Introduction

When we write scientific code, we often deal with large amounts of data and numerous data processing steps. Not rarely will we face out-of-memory errors, when the data gets too large for our RAM. Here are 5 tips on what to keep in mind when running into such problems.

Tip 1: Understanding and Profiling

Before actually working on memory issues, we need to understand them fully. Technically, there are tools called profilers that help us with this which I will get into as well. But you can do some very simple things first do understand whether and how your memory is exploding.

print statements

As a first simple step, add some print statements. This has two benefits: for one, you can see until which point your code actually runs. This already helps tremendously in figuring out what part of the code is making problems. The second benefit is that we can print out the variable sizes, giving us more details on what is currently happening in our memory. Note: Your coding environment (RStudio, DataSpell, …) will also give you options to execute code on a line-by-line basis, and can show you what’s currently stored in memory! Also make use of that. For me, however, I often need to get back to these raw tools, because a coding environment itself requires a lot of memory. So when I am dealing with memory issues, I usually exit the coding environment and run the code from the command line.

corine_data = rxr.open_rasterio('other_inputs/corine_data_full_mapped_classes.tif', chunks={'x': 1000, 'y': 1000})
pucher_data = rxr.open_rasterio('/home/konni/Documents/phd/data/forest_age_pucher/agecl_1_perc.tif')
print(f"Memory usage of corine_data (approx): {corine_data.nbytes / (1024 ** 2):.2f} MB")

target_classes = [311, 312, 313]

print('create mask')
corine_mask = xr.where(corine_data.isin(target_classes), 1, 0).astype(np.int16)
print(f"Memory usage of corine_mask (approx): {corine_mask.nbytes / (1024 ** 2):.2f} MB")

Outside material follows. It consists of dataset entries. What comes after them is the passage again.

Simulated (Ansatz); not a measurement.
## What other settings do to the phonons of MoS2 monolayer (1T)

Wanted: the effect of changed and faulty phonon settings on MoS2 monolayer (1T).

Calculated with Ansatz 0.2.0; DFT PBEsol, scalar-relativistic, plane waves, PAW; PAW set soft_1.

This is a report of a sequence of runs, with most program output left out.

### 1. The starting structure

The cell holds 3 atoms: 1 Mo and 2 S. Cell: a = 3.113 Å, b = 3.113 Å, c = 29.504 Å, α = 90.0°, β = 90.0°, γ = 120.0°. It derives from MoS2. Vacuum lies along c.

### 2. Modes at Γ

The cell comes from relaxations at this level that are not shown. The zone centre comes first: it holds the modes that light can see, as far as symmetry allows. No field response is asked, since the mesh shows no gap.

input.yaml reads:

print('reproject to get CORINE sums in Pucher resolution')
class_count = corine_mask.rio.reproject_match(match_data_array=pucher_data, resampling=Resampling.sum)
print(f"Memory usage of class_count (approx): {class_count.nbytes / (1024 ** 2):.2f} MB")

print('convert to float')
class_count = class_count.astype(float)
print(f"Memory usage of class_count after conversion to float (approx): {class_count.nbytes / (1024 ** 2):.2f} MB")
print('divide')

This code was initially giving me OOM-errors (out of memory). As a first step, I simply added some print statements which helped me find the culprits.

htop and similar tools to understand memory consumption

Monitoring resource usage with `htop`

htop is a command line tool that shows you the usage of your computer resources. It can show you your memory consumption per program, and also whether the memory is swapping (see the Swp line in the image above: 6GB of my swap was in use). This is the computer’s last resort and means that the memory is copied to disk. This keeps the computations alive but makes them extremely slow (often they then will never finish).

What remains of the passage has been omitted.